I wanted to create an external table and load data into it through pig script. I followed the below approach:
Ok. Create a external hive table with a schema layout somewhere in HDFS directory. Lets say
create external table emp_records(id int,
name String,
city String)
row formatted delimited
fields terminated by '|'
location '/user/cloudera/outputfiles/usecase1';
Just create a table like above and no need to load any file into that directory.
Now write a Pig script that we read data for some input directory and then when you store the output of that Pig script use as below
A = LOAD 'inputfile.txt' USING PigStorage(',') AS(id:int,name:chararray,city:chararray);
B = FILTER A by id > = 678933;
C = FOREACH B GENERATE id,name,city;
STORE C INTO '/user/cloudera/outputfiles/usecase1' USING PigStorage('|');
Ensure that destination location and delimiter and schema layout of final FOREACH statement in you Pigscript matches with Hive DDL schema.
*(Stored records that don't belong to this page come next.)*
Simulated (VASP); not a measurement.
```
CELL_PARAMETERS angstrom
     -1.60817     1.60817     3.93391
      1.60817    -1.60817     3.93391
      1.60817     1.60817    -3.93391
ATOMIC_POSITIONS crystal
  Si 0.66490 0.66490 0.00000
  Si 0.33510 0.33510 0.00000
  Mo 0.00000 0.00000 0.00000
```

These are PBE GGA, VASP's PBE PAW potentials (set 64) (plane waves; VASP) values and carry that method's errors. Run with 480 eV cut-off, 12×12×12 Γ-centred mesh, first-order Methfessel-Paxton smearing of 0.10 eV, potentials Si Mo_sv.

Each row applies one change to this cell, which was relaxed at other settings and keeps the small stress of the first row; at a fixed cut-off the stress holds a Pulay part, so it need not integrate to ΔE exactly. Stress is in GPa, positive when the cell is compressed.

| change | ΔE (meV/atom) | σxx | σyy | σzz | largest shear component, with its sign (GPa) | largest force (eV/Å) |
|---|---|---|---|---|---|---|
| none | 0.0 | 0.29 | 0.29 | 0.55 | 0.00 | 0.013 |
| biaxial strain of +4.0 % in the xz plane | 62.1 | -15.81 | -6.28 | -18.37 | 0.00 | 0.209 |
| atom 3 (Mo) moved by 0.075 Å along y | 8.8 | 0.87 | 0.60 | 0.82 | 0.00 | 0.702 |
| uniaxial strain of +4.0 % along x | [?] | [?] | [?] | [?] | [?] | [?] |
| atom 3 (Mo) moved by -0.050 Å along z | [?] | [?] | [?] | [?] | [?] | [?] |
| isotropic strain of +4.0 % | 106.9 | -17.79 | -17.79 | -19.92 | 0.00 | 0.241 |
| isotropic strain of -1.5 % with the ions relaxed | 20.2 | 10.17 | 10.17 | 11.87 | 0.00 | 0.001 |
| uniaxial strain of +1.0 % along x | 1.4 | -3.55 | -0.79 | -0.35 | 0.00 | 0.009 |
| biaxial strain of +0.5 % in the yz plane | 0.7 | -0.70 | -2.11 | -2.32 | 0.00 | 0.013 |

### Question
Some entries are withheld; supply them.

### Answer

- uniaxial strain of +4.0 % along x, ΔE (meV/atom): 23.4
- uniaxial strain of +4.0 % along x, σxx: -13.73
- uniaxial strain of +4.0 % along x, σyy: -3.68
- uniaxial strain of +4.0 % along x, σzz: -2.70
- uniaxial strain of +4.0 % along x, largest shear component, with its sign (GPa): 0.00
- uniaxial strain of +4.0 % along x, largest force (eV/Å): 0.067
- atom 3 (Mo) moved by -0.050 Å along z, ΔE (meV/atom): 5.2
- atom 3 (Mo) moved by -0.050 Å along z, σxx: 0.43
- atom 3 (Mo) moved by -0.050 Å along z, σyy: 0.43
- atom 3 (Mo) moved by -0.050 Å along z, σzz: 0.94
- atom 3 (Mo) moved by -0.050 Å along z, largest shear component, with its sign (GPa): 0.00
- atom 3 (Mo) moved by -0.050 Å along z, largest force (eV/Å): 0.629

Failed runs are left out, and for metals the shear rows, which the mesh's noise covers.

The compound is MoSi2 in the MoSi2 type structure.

My problem is, when I first created the table, it is creating a directory in hdfs, and when I tried to store a file using script, it throws an error saying "folder already exists". It looks like pig store always writes to a new directory with only specific name?
Is there any way to avoid this issue?
And are there any other attributes we can use with STORE command in PIG to write to a specific diretory/file everytime?
Thanks Ram